The FASB on Jan. 5, 2017, published Accounting Standards Update (ASU) No. 2017-01, Business Combinations (Topic 805): Clarifying the Definition of a Business, to clear up the guidance for determining whether the purchase or sale of an asset or group of assets qualifies as the purchase or disposal of a business.
The revision of the definition of “business” in the Accounting Standards Codification is expected to reduce the number of transactions that qualify as business combinations versus routine deals involving assets. Public companies must follow the new guidance for annual periods beginning after Dec. 15, including interim periods within those fiscal years. Privately held companies and other organizations must adhere to the new definition for fiscal years beginning after Dec. 15, 2018, and interim periods within fiscal years that begin after Dec. 15, 2019.

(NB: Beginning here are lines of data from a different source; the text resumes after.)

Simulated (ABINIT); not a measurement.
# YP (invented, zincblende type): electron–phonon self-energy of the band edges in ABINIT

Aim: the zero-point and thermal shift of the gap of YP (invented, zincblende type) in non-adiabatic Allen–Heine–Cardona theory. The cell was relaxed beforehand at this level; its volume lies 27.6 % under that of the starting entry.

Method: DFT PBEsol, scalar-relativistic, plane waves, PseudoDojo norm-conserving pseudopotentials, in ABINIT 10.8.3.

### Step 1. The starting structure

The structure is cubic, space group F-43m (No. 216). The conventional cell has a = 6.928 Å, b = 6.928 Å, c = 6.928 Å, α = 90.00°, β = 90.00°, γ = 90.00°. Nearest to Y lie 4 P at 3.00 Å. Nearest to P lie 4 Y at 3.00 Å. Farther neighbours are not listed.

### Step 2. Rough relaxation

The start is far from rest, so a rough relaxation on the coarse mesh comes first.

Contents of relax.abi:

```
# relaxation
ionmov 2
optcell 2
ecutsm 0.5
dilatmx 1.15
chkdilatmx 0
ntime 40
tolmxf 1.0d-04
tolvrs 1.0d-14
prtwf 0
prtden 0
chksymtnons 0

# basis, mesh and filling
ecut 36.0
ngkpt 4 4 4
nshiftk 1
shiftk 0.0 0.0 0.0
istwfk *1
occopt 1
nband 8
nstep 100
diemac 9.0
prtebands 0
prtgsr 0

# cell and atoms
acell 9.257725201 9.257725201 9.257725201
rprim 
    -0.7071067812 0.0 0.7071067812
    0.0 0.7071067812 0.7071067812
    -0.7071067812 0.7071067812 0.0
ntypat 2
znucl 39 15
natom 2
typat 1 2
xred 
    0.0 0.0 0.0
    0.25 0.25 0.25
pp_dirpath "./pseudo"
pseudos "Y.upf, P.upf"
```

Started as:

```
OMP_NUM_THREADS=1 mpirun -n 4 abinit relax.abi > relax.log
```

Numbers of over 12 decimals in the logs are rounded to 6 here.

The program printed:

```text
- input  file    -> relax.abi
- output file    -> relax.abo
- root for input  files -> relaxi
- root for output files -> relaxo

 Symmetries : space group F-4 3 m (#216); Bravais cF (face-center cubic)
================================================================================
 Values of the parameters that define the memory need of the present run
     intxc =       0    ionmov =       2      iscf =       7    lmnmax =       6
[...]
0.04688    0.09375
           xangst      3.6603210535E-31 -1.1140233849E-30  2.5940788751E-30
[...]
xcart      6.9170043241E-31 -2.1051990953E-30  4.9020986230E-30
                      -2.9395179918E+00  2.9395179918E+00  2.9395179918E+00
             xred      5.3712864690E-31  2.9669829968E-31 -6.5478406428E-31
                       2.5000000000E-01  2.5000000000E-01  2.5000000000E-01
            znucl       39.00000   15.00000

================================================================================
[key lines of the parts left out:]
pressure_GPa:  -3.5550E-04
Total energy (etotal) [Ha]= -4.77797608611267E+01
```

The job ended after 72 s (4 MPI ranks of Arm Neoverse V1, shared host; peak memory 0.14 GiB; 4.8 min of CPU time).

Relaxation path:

Critics have long complained that the current definition of a business is overly broad and captures too many day-to-day purchases of assets, requiring businesses to follow U.S. GAAP’s relatively more complex rules for business combinations.
“Stakeholders expressed concerns that the definition of a business is applied too broadly and that many transactions recorded as business acquisitions are, in fact, more akin to asset acquisitions,” FASB Chairman Russell Golden said in a statement. “The new standard addresses this by clarifying the definition of a business while reducing the cost and complexity of analyzing these transactions.”
The update lays out new minimum requirements for a set of assets to be considered a business. A set must, at minimum, include an “input” and a substantive process that together significantly contribute to create outputs. The standard provides guidance to determine whether both an input and a substantive process are present. It also includes two sets of criteria to consider whether a set has outputs.
Although outputs are not required for a set to be a business, outputs generally are a key element of a business, the FASB said. Outputs typically are considered goods or services for customers, investment income, or other revenues. Inputs can include people, intellectual property, or raw materials.
The update also provides a screen, or shortcut, to help accountants make a quick call about when a set of assets is not a business. The screen requires that when substantially all the fair value of the gross assets acquired or disposed of is concentrated in a single asset or a group of similar identifiable assets, the set is not a business.
The new definition is based on a proposal the FASB released in November 2015 as Proposed ASU No. 2015-330, Business Combinations (Topic 805): Clarifying the Definition of a Business.
The update is considered phase one of the FASB’s broader effort sharpen the difference between the acquisition or sale of a business and the acquisition or sale of a group of assets.
In June, the FASB released what it considers phase two, via Proposed ASU No. 2016-250, Other Income — Gains and Losses From the Derecognition of Nonfinancial Assets (Subtopic 610-20): Clarifying the Scope of Asset Derecognition Guidance and Accounting for Partial Sales of Nonfinancial Assets, to clarify how to account for sales and disposals of nonfinancial assets like real estate.
The planned amendments would typically apply to contracts “in which substantially all of the fair value of the assets promised to a counterparty is concentrated in nonfinancial assets” and subsidiaries “in which substantially all of the fair value of the assets in the subsidiary is concentrated in nonfinancial assets.” The FASB expects to publish a final update to U.S. GAAP in the coming months.